The heat is on, literally and figuratively, for Poudre School District, which was forced to close classes last week 2 hours early on Wednesday and Thursday, September 7 and 8, due to temperatures in the high-90’s and a lack of air-conditioning units within the district’s school buildings, leaving many in the community with frustrating questions.
According to a news release issued by the district, most of PSD schools do not have air conditioning, with some having AC only in certain locations, for instance computer lab or media centers. While PSD announced they had made efforts to cool classrooms down by opening school doors earlier in the mornings to draw cool air in before closing them for the first bell, as well as buying fans for all classrooms, those efforts were not enough to combat last week’s forecasted high temperatures, which PSD said often resulted in classroom temperatures reaching the high-80s to 90s.
In the news release, PSD said they’re currently working through the process of obtaining cost estimates and timelines for air-conditioning installation in all schools, but that it is multi-million-dollar project that’s anticipated to take at least several years to complete and will likely require support from voters in the future. With temperatures continuing to rise on a yearly basis, PSD stated they feel despite cost and time, it’s an important step for the district.
CSU Professor Director and Climatologist Russ Schumacher said that while Northern Colorado has seen a trend of increasing temperatures leading into fall, it’s hard to know for sure if these trends are to be expected as the new normal.
“We’ve definitely seen within the last five years or so a lot of heat in September that was very rare for the month historically. Of the top 12 warmest days in September, in the history of the Fort Collins Weather Station, 11 of those days have been since 2013 and 10 of them have been since 2017, so we’ve had repeated September heatwaves and that’s obviously after school begins in the fall,” Russ said. “I’m not exactly sure if we should necessarily be counting on this happening every single year going forward but there has been a trend for the kinds of temperatures that we usually associate with a hot summer day extending now into September.”
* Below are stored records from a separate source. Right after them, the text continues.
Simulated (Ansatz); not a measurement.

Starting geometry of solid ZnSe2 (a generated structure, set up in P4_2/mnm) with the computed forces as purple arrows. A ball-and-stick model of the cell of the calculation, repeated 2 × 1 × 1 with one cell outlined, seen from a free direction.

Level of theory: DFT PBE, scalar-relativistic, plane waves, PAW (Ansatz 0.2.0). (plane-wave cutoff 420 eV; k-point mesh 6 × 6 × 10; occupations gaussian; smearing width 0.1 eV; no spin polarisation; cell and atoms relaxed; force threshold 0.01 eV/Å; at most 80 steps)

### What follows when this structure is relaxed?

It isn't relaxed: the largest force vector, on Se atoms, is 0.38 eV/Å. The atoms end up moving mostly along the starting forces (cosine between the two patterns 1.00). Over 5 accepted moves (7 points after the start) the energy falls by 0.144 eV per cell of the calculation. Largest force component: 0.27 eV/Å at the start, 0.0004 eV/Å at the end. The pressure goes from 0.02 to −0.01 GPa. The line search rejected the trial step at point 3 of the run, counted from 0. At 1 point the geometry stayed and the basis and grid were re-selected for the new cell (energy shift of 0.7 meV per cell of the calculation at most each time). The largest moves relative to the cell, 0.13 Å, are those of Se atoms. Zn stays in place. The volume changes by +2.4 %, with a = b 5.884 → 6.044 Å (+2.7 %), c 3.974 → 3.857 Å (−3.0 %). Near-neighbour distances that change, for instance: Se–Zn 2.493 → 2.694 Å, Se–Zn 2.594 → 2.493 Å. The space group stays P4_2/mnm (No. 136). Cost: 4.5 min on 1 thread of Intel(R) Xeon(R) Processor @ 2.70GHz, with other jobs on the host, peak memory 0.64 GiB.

Russ also said that as we proceed into the fall, it becomes harder to continue reaching higher temperatures such as mid to high 90’s as parts of Northern Colorado have seen so far this September, however, the consistency in trends are still concerning even if exact predictions can’t be made moving forward.
“I’m not sure we should be expecting 95+ temperatures in late September, but that being said, the fall season as a whole has been warming and it’s the fastest warming season at least in the last 40 years in Northern Colorado,” Russ said “So, on the one hand the sun angle going down as we get into the fall does limit how hot we can get later into the fall we go, but we’ve certainly seen early September getting a lot warmer and just this fall in general becoming warmer, as well.”
Russ added that last week was the end of extreme heat in the forecast and Northern Colorado would be seeing a cold front moving in shortly after, but that even still, the temperatures were still going to be higher than typically expected for this time of year.
“Today (9/8/22) is the last day of the really extreme heat, the cold front is going to come through tonight and tomorrow and then Saturday will be quite a bit cooler, so I don’t think we’re going to be back to these upper 90’s temperatures again I don’t think, but it is going to warm back up again in the next week, the cool down is only going to last for a couple of days,” Russ said. “It’s likely only going to reach into the 80’s as opposed to the upper 90’s, but still, above average for this time of the year.”
According to PSD, of their 55 schools, including PSD-authorized charters, 33 (about 60%) do not have air conditioning, which is a mixture of elementary, middle, and high schools, and the Calendar Committee continues to examine the additional changes that should be made to future school year calendars in response to overheated classrooms.
PSD said in the same news release that the issue of no air-conditioning is not unlike an issue other school districts in Northern Colorado and along the Front Range are facing, as well. PSD further stated that as part of past bond and mill levy override requests, they have prioritized the construction of new schools and needed updates to existing schools, such as the replacement of decades-old carpet, roofs and boilers, the installation of inclusive playground equipment or upgrades to fire alarm and other security systems, but at the same time they remain engaged in a Request for Proposal (RFP) to eventually secure the installation of air conditioning in all of their schools, though, as they’ve stated, that process should be expected to be considerably lengthy and likely involve community support.